12

Per https://stackoverflow.com/a/48981834/1840471, this is an implementation of the weighted Gini coefficient in Python:

import numpy as np
def gini(x, weights=None):
    if weights is None:
        weights = np.ones_like(x)
    # Calculate mean absolute deviation in two steps, for weights.
    count = np.multiply.outer(weights, weights)
    mad = np.abs(np.subtract.outer(x, x) * count).sum() / count.sum()
    rmad = mad / np.average(x, weights=weights)
    # Gini equals half the relative mean absolute deviation.
    return 0.5 * rmad

This is clean and works well for medium-sized arrays, but as warned in its initial suggestion (https://stackoverflow.com/a/39513799/1840471) it's O(n2). On my computer that means it breaks after ~20k rows:

n = 20000  # Works, 30000 fails.
gini(np.random.rand(n), np.random.rand(n))

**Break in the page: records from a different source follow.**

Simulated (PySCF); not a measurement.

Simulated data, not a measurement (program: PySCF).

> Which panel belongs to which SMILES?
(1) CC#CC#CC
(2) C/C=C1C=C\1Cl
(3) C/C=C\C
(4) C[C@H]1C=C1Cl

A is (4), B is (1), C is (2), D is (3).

Can this be adjusted to work for larger datasets? Mine is ~150k rows.

janw
  • 8,758
  • 11
  • 40
  • 62
Max Ghenis
  • 14,783
  • 16
  • 84
  • 132
  • This may be of use: https://www.jstatsoft.org/article/view/v015i01/0 – Alex Feb 27 '18 at 01:15
  • For a related statistic, i.e. the weighted coefficient of variation, see [this answer](https://stackoverflow.com/a/53748541/832230). In its calculation, it uses the standard deviation, not the absolute deviation. – Asclepius Dec 12 '18 at 17:54

2 Answers2

17

Here is a version which is much faster than the one you provided above, and also uses a simplified formula for the case without weight to get even faster results in that case.

def gini(x, w=None):
    # The rest of the code requires numpy arrays.
    x = np.asarray(x)
    if w is not None:
        w = np.asarray(w)
        sorted_indices = np.argsort(x)
        sorted_x = x[sorted_indices]
        sorted_w = w[sorted_indices]
        # Force float dtype to avoid overflows
        cumw = np.cumsum(sorted_w, dtype=float)
        cumxw = np.cumsum(sorted_x * sorted_w, dtype=float)
        return (np.sum(cumxw[1:] * cumw[:-1] - cumxw[:-1] * cumw[1:]) / 
                (cumxw[-1] * cumw[-1]))
    else:
        sorted_x = np.sort(x)
        n = len(x)
        cumx = np.cumsum(sorted_x, dtype=float)
        # The above formula, with all weights equal to 1 simplifies to:
        return (n + 1 - 2 * np.sum(cumx) / cumx[-1]) / n

Here is some test code to check we get (mostly) the same results:

>>> x = np.random.rand(1000000)
>>> w = np.random.rand(1000000)
>>> gini_max_ghenis(x, w)
0.33376310938610521
>>> gini(x, w)
0.33376310938610382

But the speed is very different:

%timeit gini(x, w)
203 ms ± 3.68 ms per loop (mean ± std. dev. of 7 runs, 1 loop each)

%timeit gini_max_ghenis(x, w)
55.6 s ± 3.35 s per loop (mean ± std. dev. of 7 runs, 1 loop each)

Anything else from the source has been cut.